Working-Class Media Needed in United States

The United States needs “a working-class media” to “recover” control of the national conversation about income inequality, class and race and their intersection, social justice journalist Carla Murphy told organized labor communicators.

Murphy said that without such a working-class media—now nonexistent except for the People’s World of Chicago and a few other outlets—the corporate class and its mischaracterizations, or worse, of workers still would dominate the national discussion. And that discussion also excludes the linkage between class and race, she told the International Labor Communications Association biennial convention.

Murphy keynoted the convention, which drew many of the nation’s top union communicators to the Tommy Douglas Conference Center in Silver Spring, Maryland, a Washington suburb, on Nov. 14–15.

The convention also featured panel presentations on new media and its uses, labor-community coalitions—with the successful fight against Missouri’s "right to work" law showcased—use of social media and online and offline organizing. Whole-group sessions saw two California union communicators explain how they changed the populace’s view of workers and unions in the Golden State, and a discussion on organizing to combat wage theft in Minnesota. An awards banquet honored the best labor journalism of calendar year 2018.

Murphy explained that labor media, if it grabs the opportunity, can refocus the socioeconomic discussion by addressing such issues as widespread anger at flat or declining incomes since 1970, why there should be “a view of power from the underside” of the income scale, and how the 1% abuses its control of politics and the economy. That anger spans races, incomes and political affiliation, she noted.

The void labor media could fill was created by the decline of the mainstream media—due to the collapse of revenues thanks to the Internet and the mushrooming explosion of alternative outlets such as blogs, cable channels, talk radio and Twitter. The anti-worker right has exploited that void, Murphy said. Workers and their allies have not.

“Media is an ecosystem to establish the terms of the debate” over the future of U.S. workers, she said, not just in terms of income but in terms of workplace control. “Fox and talk radio established that” ecosystem “for the Republicans.” But the United States needs funding to find, train and staff working-class people on their own media system, she added. “Organized labor should turn its attention to the mediascape in a massive way.”

“Labor is not present in the media,” and that means “it is ceding a power position” to the corporate elite, the right wing and their political allies, she pointed out.

But if and when labor decides, as a movement, to create its own alternative media ecosystem—the AFL-CIO was lobbied to do so in past years, but did not—it also must not make the same mistakes the mainstream media has in terms of who it hires and the perspectives they bring.

Murphy noted the nation’s remaining newsrooms remain overwhelmingly white, male and, now, college-educated. That’s even though the number of newsroom workers has declined by approximately half since 1990, federal data shows. Meanwhile, the number of social media workers more than tripled, and is now double newsroom employee rolls.

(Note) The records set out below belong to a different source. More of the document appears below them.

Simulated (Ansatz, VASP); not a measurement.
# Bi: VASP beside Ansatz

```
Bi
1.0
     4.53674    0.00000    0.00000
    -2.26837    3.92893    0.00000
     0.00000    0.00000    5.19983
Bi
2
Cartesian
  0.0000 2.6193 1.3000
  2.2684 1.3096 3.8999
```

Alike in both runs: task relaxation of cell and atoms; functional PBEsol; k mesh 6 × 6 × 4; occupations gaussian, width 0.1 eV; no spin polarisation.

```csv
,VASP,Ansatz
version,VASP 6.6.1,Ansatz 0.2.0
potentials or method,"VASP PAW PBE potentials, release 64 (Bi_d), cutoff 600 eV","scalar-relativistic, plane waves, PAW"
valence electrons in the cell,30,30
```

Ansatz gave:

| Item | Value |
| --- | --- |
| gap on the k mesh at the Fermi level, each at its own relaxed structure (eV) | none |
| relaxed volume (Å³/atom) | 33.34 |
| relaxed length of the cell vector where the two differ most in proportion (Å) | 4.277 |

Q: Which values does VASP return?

The demographics of the nation’s newspapers and TV networks—before everything broke up—did not reflect the nation’s population, she said. And they still don’t. Women and people of color are vastly underrepresented, and 80% of news media workers have college degrees, while only one-third of the population does. As a result, the views and even the regular lives of women, people of color and other minorities get and got short shrift, if they’re covered at all, she noted.

That fosters massive distrust of the mainstream media in the uncovered communities, Murphy said. And that mistrust predates the collapse of the mainstream media with the advent of the internet and its takeover of the mainstream’s revenues. It also predates the rise of the right-wing media ecosystem.

“But the internet also democratizes the media,” Murphy noted, both by lowering barriers to individuals entering the news stream and by letting people force to the fore topics the mainstream media previously ignored. She gave as an example the “turning point” of the Occupy movement, precursor to “Fight for 15 and a Union.” Both brought income inequality and the widening gap between the rich and the rest of us to the fore, Murphy noted.

They’ve stayed there ever since. But even when the mainstream media covered those issues, its outlets did so from the perspective of their readers—especially the 1%—and corporate advertisers. That gave workers little space or attention, she noted. That’s also where the labor press can come to the fore, Murphy said. It can do so not just in print and over the internet, but through social media, podcasts and other forms of new media. But it also needs to find—and to have somebody fund—“working-class reporters to write about working-class issues.”

Those issues transcend race, she stated. “The common interest” of working-class issues of income, wealth and imbalance of power “bonds the American working class more thoroughly than race-based residence,” segregation and other differences “divide us,” Murphy said.